Thecla Schaeffer on motherhood as both protest and power in art and creativity

As part of our Caregiving & Creativity theme, we speak with Thecla Schaeffer—an artist, former creative director, and single mother of three—about reclaiming space, rejecting outdated narratives, and creating art in the kitchen as an act of both resistance and liberation.
Thecla Schaeffer is no stranger to shaping cultural narratives. As the former creative force behind G-Star RAW and Tony’s Chocolonely and now an acclaimed visual artist, she has spent her career pushing boundaries.
However, her work has taken on a new, urgent power through the lens of motherhood—raw, complex, and deeply personal. In her latest series, CATTLE: Motherhood, she asks: How does motherhood both liberate and oppress? In this powerful Q&A, Thecla reflects on time, headspace, the myth of the solitary (male) artist, and why caregiving isn’t a creative limitation but a catalyst for a new kind of artistic voice.
How has motherhood influenced your creative process or career choices?
My art is infused with the anger and frustrations about the hypocritical expectations towards women and mothers. Motherhood gave me both the emotional rawness and the urgency to express myself. And age gave me the clarity that I don’t want to explain or justify that expression anymore. I want to create something that cannot be argued with – an unapologetic female narrative that simply exists and, through its boldness, asks to be seen and interpreted.



What’s been the biggest challenge in balancing creativity and caregiving?
The biggest challenges are time and headspace. Creativity asks for expansiveness, freedom, and time to try different things. Caregiving is the exact opposite. It’s constant presence, vigilance, and giving. But it is also simply a practical challenge. You cannot leave the kids alone.

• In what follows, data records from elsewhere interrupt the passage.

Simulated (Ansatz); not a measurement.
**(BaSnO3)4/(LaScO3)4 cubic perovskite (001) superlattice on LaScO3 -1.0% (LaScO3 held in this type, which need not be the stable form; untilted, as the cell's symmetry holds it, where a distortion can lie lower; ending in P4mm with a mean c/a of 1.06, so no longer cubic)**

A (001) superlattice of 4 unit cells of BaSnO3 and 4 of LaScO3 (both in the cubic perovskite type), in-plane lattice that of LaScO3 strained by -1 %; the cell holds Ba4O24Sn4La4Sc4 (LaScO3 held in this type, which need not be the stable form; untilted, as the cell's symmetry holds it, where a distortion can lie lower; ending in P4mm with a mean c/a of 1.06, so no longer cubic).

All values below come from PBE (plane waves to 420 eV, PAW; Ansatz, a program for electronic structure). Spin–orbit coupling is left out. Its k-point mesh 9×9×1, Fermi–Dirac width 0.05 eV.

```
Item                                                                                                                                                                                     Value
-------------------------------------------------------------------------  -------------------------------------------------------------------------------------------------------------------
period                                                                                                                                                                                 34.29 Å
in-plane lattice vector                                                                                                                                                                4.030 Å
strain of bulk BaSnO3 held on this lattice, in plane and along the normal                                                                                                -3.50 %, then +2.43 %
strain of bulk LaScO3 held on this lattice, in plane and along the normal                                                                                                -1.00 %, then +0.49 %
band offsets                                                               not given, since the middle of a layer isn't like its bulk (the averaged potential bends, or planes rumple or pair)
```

That is why I decided to create my art in the kitchen, literally. This is where I can be an artist and a mother. The process is part of the art. Where and how I create my art is also a protest against – and even a liberation from – the cultural conception of the artist sitting solitary in his atelier, doing nothing but pondering his next work of art.
Have you felt pressure to ‘do it all,’ and how do you navigate that?
Absolutely. But I think the more honest question is: Is it pressure, or is it reality? Because very often, women actually do have to do it all. And then we’re told it’s just “in our heads”, that the pressure is self-imposed. That’s gaslighting. Society lets us believe that we’re not good at dealing with the pressure, where, in fact, women work more hours a day than men, if you take unpaid labour into account. Research says even as much as eight full-time weeks more work a year more!
What changes would you like to see in the creative industry to better support mothers?
First of all, representation. Not just as a checkbox but because it is important that women’s stories are seen and heard. Even to this day, female artists are grossly underrepresented in museums and galleries. With the majority of art students being women, one needs to critically ask these galleries: why?
We need curators and institutions to stop seeing motherhood as a limitation. It’s a source of strength, complexity, and creativity, and the stories of women and mothers are valuable contributions to the art world.